Self-service BI: how not to turn reporting freedom into a contradiction factory
Self-service analytics only works with a shared metrics vocabulary and data trust - otherwise every department arrives at the meeting with its own version of the truth.
The self-service BI idea looks attractive: analysts and managers build the reports they need, IT is not a bottleneck, decisions happen faster. On paper it is a win for everyone.
In practice I have watched it turn into a situation where every department has its own numbers, no set of numbers matches another, and meetings are spent arguing about data rather than making decisions. This is not a new problem - the root is usually dirty master data and the absence of a shared reference layer, which self-service tooling alone cannot fix.
Why freedom without a shared vocabulary breaks analytics
When everyone builds reports independently, discrepancies in definitions are inevitable. Is "revenue" inclusive or exclusive of tax? Is an "active customer" someone who bought this month, or in the last 90 days? Is "conversion" calculated from unique visitors or from sessions?
If these questions are not resolved centrally, each analyst answers them on their own. The result: finance shows one revenue figure, sales shows another, and both are correct by their own logic. But the company cannot operate with two versions of the truth.
This is not a tool problem. It is the absence of a shared vocabulary.
What a shared metrics vocabulary is
A metrics vocabulary is a document or registry in which each key metric has a recorded:
- exact definition (what is included, what is not);
- calculation formula;
- data source;
- owner - the person responsible for its correctness;
- date of last definition update.
This is not academic work. It is a pragmatic tool that lets two people from different departments reference the same definition and arrive at the same number.
Without this, self-service BI produces not analytics but chaos with a polished interface.
Data trust is not an obvious problem
Even when metrics are defined, people will build reports outside the shared system if they do not trust the data inside it. This happens more often than it appears.

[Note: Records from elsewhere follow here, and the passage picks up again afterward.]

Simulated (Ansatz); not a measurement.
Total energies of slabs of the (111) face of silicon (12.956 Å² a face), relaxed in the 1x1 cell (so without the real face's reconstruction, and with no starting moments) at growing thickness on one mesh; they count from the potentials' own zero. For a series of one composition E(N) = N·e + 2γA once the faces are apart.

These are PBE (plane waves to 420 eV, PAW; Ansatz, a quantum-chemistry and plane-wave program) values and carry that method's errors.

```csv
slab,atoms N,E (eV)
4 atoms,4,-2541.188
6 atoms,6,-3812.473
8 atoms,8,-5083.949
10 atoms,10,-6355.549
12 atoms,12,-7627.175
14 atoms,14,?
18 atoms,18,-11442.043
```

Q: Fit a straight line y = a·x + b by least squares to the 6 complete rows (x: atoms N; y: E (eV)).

Typical signs of missing trust:
- "The system says one thing, but we all know the real number is different."
- "That figure is wrong - Maria counts it differently."
- "Last month's data hasn't updated yet, so I pulled it from my own spreadsheet."
If phrases like these come up regularly, the reporting system is not the source of truth. It is one source among several, equal in standing to personal spreadsheets.
The solution is not to force everyone to use only the system. The solution is to understand why the data in the system does not earn trust, and fix that.
How to structure self-service so it works
A few principles that separate working implementations from broken ones:
- A semantic layer. Instead of direct table access - a managed layer with pre-built metrics and dimensions. Analysts choose from verified definitions instead of creating their own.
- Certified reports. A subset of reports is reviewed, versioned, and marked as "official". The rest are working drafts, not for decision-making.
- A metric change process. If a metric definition changes, it goes through the owner, with notification to dependent reports.
- Data lineage. An analyst should be able to answer "where did this number come from" in a reasonable amount of time.
Self-service is not "everyone is their own analyst". It is "everyone can independently ask questions of a shared, verified knowledge base".
A practical maturity check
A few questions that help assess where a company stands:
- If two managers independently calculate "revenue for last quarter", do they get the same number?
- Is there a single place where the official definition of each key metric is recorded?
- When numbers diverge in a meeting, is there a clear process for reconciling them?
- Who is responsible for the correctness of data in the BI system?
If at least two of these questions have no clear answer, self-service BI is currently producing more questions than answers.